Only slowly have more and more modern companies recognized that industrial design is an essential part of a company’s business strategy. A favorable recognizability of products is essential – every item essentially determines a company’s image.
To make this a little bit clearer. Just imagine all of a company’s products are standing in front of you. They are easy to spot but the logo is concealed. Only if the products resemble each other will you be able to recognise them as being part of one product family, only then can one speak of a defined corporate design. If the design of various products is too diverse, it has the same effect as a cuckoo’s egg: It will not really fit into the nest, irrespective of the product family.
At this point it is necessary to also speak about OEM items. Products fabricated by an Original Equipment Manufacturer most often come into the market under a foreign name. An OEM fabricates products and offers them to other companies for distribution. Even though these OEM products might have a company’s logo, they do not fit into the firm-specific identity.
A consequent and independent industrial design would have incredible potential to differentiate itself from competitors. Especially since many products today resemble each other more than ever before.
Nature was the model for this innovative washing machine. An organic curvature is used to stage the outward appearance and also gets closer to its internal function. A sphere sticks out from the masses, is recognizable and distinctive.
To develop a design resemblance and uniformity for a company’s complete range of products is not an easy task. But the effort is worthwhile, especially when a form language is found that can be used on a long-term basis. A customer can recognise the product at first glance as it stands out from the masses. In the best case scenario a new image is created and the brand is made unique.
How to create a sign language for a certain brand?
Establishing typical characteristics.
Whether it is the defined curving of edges or a very specific form for control elements: In defining a typical sign language one can also define independent features that when repeated in good proportion with different products of the same firm can create a value of brand recognition. A simple form can also create this unique characteristic: One has only to think of that triangular Swiss chocolate everyone recognizes at first sight.

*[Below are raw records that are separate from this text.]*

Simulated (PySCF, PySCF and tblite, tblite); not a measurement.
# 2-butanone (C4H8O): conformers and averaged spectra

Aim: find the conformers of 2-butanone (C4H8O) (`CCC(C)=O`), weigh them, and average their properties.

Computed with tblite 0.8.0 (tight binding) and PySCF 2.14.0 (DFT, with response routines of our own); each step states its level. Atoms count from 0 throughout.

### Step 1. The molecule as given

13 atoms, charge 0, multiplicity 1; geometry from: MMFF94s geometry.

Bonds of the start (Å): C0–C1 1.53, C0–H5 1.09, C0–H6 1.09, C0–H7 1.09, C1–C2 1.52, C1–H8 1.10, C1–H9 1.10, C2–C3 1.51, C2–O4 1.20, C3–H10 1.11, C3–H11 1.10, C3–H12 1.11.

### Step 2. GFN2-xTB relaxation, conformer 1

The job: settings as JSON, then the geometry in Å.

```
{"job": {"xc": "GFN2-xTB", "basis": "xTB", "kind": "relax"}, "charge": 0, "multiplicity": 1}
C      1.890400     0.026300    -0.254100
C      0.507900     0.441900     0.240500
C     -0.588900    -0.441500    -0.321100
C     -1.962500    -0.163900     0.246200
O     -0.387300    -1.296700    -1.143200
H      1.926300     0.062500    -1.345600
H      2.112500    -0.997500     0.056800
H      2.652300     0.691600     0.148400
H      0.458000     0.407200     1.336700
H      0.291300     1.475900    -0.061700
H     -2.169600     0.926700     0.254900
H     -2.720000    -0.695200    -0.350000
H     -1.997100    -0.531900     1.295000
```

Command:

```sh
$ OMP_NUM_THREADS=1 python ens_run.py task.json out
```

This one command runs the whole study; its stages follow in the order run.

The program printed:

A consistent overall image.
Similarly used materials can symbolise affiliation with a brand. For example the way a material‘s surface is treated, the combination of different materials – in professional industrial design this should manifest itself in every product as well. Only that way will all items, like a puzzle, fit together into a big, coherent overall picture. A consistent coloring, a typical finishing of surfaces or the use of typography heightens the affect of family resemblance. Just think of the famous Mercedes Silver Arrow, its typical silver surface unites a wide range of rather different race cars and marks them nonetheless as Mercedes-Benz. On the contrary, when speaking about a red racing car one might mean a racer from Stuttgart. Most people, though, will more than likely think of a famous car from Italy.
A product personality.
Products, like companies, emit a certain character. There are serious, humorous, aggressive, boring, nice, sweet or simply pragmatic products. This results from the fact that certain forms, colors, and materials in our perception provoke different associations. For example, round forms combined with soft materials and vibrant colors appear friendlier than sharp and edgy contours paired with hard materials and a greyish coloring. There is a reason why in movies the bad guys often wear dark garb and carry around a bunch of sharp weapons. We have learned through experience that sharp edges bear a risk of injuries and therefore react to them with a certain respect. Skillfully applied, this learned sign language can be used to give a product a unique characteristic. Thus the created product identity should always be in harmony with a company’s identity and never contradict the product’s function. Industrial design should not only reflect a product’s requirements but also that of the brand. To ideally emphasise the character of a product three points have to always be taken into consideration: The function, the CI and the target group.
To put it more simply: A product should radiate its function and the appropriate associations. A waterproof device should not only be waterproof but also look ‚waterproof.‘ A sports car should not only drive fast but look fast when parked. We perceive a product’s quality optically – if the design is not optimal in this area, a product can have the best quality, but we will not see it. The result: We turn towards a better-designed product without even testing the other one even once. The kitchen knife Sharko is a good example of how optic and function go hand in hand and complement each other. The inspired form resembles a shark. This elegant hunter is known for its knife-sharp teeth. Therefore the dynamically curved shark-like knife form also arouses the association “sharp”. Even though this is not a conscious process the spectator cannot evade this effect: The knife seems sharp without even being tested.
In addition to function the character of a product can also symbolise and strengthen the image profile of the company and brand. The definition certainly depends on the marketing strategy which has been prepared in advance. Not only should the product be well-adjusted to a corporate identity but the product design as well. A product might be best sold to a certain target group through the use of humour, while another target group might be discouraged by such efforts. The best case is an effective entity where a product’s design is efficient and fits well into the firm’s identity. This makes every product a brand statement.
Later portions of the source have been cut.